[debops-users] Current state of the DebOps test suite

Friday, 15 December 2017

Hello everyone,

The tl;dr version
-----------------

Today I pushed the code of the new test suite for the DebOps monorepo that
i've been working on for the last three weeks or so. The test suite uses
GitLab CI, Vagrant, KVM and LXC to test DebOps roles and playbooks in
different configurations. You can check out the results here:

    https://gitlab.com/debops/debops/pipelines/15127360

The DebOps repository on GitLab is automatically mirrored from the one on
GitHub, to perform the role tests using the new GitLab CI pipeline. Along
with it, you can check out the DebOps tests performed on Travis-CI:

    https://travis-ci.org/debops/debops

The code on Travis is used to lint the code in the repository (YAML, Python
and soon Bash source code, reStructuredText documentation based on Sphinx), as
well as test if the DebOps Docker image is correctly built before the new
changes are pushed to Docker.

How DebOps was tested in the past
---------------------------------

Previous iteration of DebOps, which used separate repositories for each
Ansible role and the set of playbooks, relied on Travis-CI to perform the code
tests. The test suite was created by me and Nick Janetakis around 2015 and
used a central git repository to store the test suite itself; Rolespec,
written by Nick, was an application that performed the testing. The role
repositories themselves didn't have any test code in them - centralization
allowed for a common test environment for all roles and made the role commits
a bit cleaner since any issues in the test suite could be resolved in its own
repository.

Unfortunately with the merge of the project repositories to a single monorepo
this system had to be abandoned - Travis-CI has a short time limit for a test,
which could be occasionally exceeded by the larger roles like 'debops.gitlab',
etc. One option to test the monorepo was usage of the Travis build matrix,
however a limit of 200 separate builds in this system meant that with
currently ~120 roles it will quickly be not enough, not to mention that using
build matrix in this way means abusing free resources provided by Travis,
which I really wanted to avoid.

Therefore I decided to rely on Travis-CI only for the code linting and
ensuring that the monorepo was "sane" enough to work. The testing of the
individual roles and their combinations in playbooks had to be done
separately.

Current state of the DebOps tests on Travis-CI
----------------------------------------------

The main project repository on GitHub is hooked up to the Travis-CI public
infrastructure to perform automatic tests of any new pull requests. Because if
this, it's a good place to validate the incoming code to quickly find simple
errors. At the moment the Travis-CI performs the following tests:

- PEP8 compliance of the Python scripts is tested using 'pycodestyle'. At the
  moment the result of this test is ignored by DebOps due to massive amount of
  errors currently present in the various Python scripts in the repository.
  When everything is cleaned up, this test will be enabled and the PEP8
  compliance will be enforced.

- test of the 'debops-tools' scripts using nose2 package and existing set of
  tests written by Hartmut Goebel, back when they were in the separate
  repository.

- Build of the DebOps documentation located in the 'docs/' subdirectory, based
  on reStructuredText, Sphinx and ReadTheDocs. This test should ensure that
  the documentation available on https://docs.debops.org/ will be rendered
  correctly. Currently the documentation included in the monorepo is not
  published there yet, the role documentation needs to be moved in place.

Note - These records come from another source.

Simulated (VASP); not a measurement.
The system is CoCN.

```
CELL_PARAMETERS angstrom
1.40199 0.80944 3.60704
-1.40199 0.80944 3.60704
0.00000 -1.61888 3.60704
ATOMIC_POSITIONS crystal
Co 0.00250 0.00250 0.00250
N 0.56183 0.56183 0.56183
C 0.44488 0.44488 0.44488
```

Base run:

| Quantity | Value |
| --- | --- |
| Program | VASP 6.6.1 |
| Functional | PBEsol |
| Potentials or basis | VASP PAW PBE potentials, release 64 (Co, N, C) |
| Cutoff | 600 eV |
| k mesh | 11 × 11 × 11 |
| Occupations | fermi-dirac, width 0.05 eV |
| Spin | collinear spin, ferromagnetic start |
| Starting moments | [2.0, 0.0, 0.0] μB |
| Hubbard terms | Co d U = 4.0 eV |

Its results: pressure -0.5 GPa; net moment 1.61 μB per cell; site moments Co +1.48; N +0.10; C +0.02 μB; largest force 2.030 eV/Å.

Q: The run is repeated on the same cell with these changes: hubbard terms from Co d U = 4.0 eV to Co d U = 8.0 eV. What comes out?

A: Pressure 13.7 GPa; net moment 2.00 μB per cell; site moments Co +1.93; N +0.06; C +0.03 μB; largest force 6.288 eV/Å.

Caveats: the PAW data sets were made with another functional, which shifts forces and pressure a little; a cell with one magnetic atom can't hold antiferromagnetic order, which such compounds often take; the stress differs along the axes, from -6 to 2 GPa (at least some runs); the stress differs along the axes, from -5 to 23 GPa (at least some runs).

- Ansible playbook syntax check performed on the 'site.yml' playbook which
  includes almost all other Ansible code. This test should catch simple issues
  with the Ansible code before more involved testing is performed. At the
  moment there's massive amount of warnings due to Ansible not finding
  inventory groups defined in the playbooks; the Ansible developers already
  know about this issue and hopefully this will be fixed in the future.

- YAML syntax of the entire project is tested using 'yamllint' with some
  relaxed configuration that should account for the style of the YAML used in
  DebOps. At the moment the result of this test is ignored due to massive
  amount of errors in YAML files all over the code base. When they are fixed,
  this test will be enforced.

- The syntax of the Dockerfile is checked by the 'hadolint' script to ensure
  that the changes to it will result in an usable container image.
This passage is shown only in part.